Six Days in June (2007)

Six Days in June (Directed by Ilan Ziv, WGBH, 2007) This is the definitive documentary on the 1967 Six-Day War whose aftermath has resulted in the Arab-Israeli imbroglio that exists up to this day. Most remarkable are the interviews with key, as well as ordinary, individuals who were involved in these events in Israel, Egypt, Jordan, Moscow, Washington, Syria, and Palestine. Their frank accounts of how events unfolded, together with news and home movies, provide, in two hours, authoritative insights into the key personalities, the Cold War implications, and how the Arabs were stunned by the magnitude of their defeat.
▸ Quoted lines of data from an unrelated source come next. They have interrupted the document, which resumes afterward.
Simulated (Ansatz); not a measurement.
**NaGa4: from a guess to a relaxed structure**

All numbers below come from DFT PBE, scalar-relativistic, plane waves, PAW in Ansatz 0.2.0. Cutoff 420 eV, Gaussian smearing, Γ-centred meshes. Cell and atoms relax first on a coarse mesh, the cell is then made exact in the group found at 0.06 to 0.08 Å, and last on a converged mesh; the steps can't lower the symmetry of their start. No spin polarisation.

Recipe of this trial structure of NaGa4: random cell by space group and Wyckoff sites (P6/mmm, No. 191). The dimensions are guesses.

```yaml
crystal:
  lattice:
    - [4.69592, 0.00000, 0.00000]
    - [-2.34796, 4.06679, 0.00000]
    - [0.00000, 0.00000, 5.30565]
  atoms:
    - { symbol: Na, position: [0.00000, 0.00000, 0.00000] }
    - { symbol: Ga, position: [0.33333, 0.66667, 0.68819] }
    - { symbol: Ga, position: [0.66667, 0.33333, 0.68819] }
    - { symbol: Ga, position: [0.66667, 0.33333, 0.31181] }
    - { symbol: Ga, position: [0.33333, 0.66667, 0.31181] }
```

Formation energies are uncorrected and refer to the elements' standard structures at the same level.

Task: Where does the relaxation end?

The story commences with President Nasser’s decision to remove the UN Peacekeeping Force from Sinai. UN officials realized that the blocking of Israel sea access through the Strait of Tiran was a likely prelude to war. Once UN forces left, Nasser seemed intent on an Arab showdown with Israel.

In retrospect, the desperate efforts by Israel Prime Minister Levi Eshkol to avoid a pre-emptive strike seem surprising. He repeatedly defied pressure from his military and unsuccessfully sought American assurance that the U. S. would assure Israel free passage through the strait. Ultimately the military prevailed and an activist general, Moshe Dayan, was named defense minister.

Concurrently, Nasser raised the military stakes by obliging Jordan’s King Hussein to come to Cairo and place his army under Egyptian command. Nasser was also seeking, without success, Moscow support for an attack on Israel. Nasser’s bellicosity resulted in Israeli’s pre-emptive military attack on June 5th. Israeli defense leaders were concerned that Israel’s survival was at stake.

Israeli massive air strikes virtually destroyed the Egyptian air force in a few hours. While Israeli embargoed any war information for over a day, fearing initiatives for an immediate cease fire, Egypt filled the air waves with false stories of devastating Israeli losses. Jordan, Egypt’s last-minute ally, found itself alone in the battle for Jerusalem.

Prime Minister Eshkol was pushed into the background as Defense Minister Dayan seized control of Israeli operations. Events changed so rapidly that, often, commanders in the field were authorized to take their own initiatives. The Egyptian army swiftly started to crumble and the Jordanians, after stiff initial fighting, fell back. Dayan, at the time, expressed a lack of interest in Jerusalem’s Old City and preferred to stop his troops before they reached the Suez Canal.

Meanwhile, Nasser was desperately seeking direct Soviet involvement and the Soviets were sending military supplies and pre-positioning planes and ships for possible direct involvement. President Johnson, in a hot line exchange with his Moscow counterpart, expressed desire for a ‘timely cease fire,’ but did not apply immediate pressure on the Israelis. Commentators said that this was the most dangerous Cold War confrontation since the Cuban Missile Crisis.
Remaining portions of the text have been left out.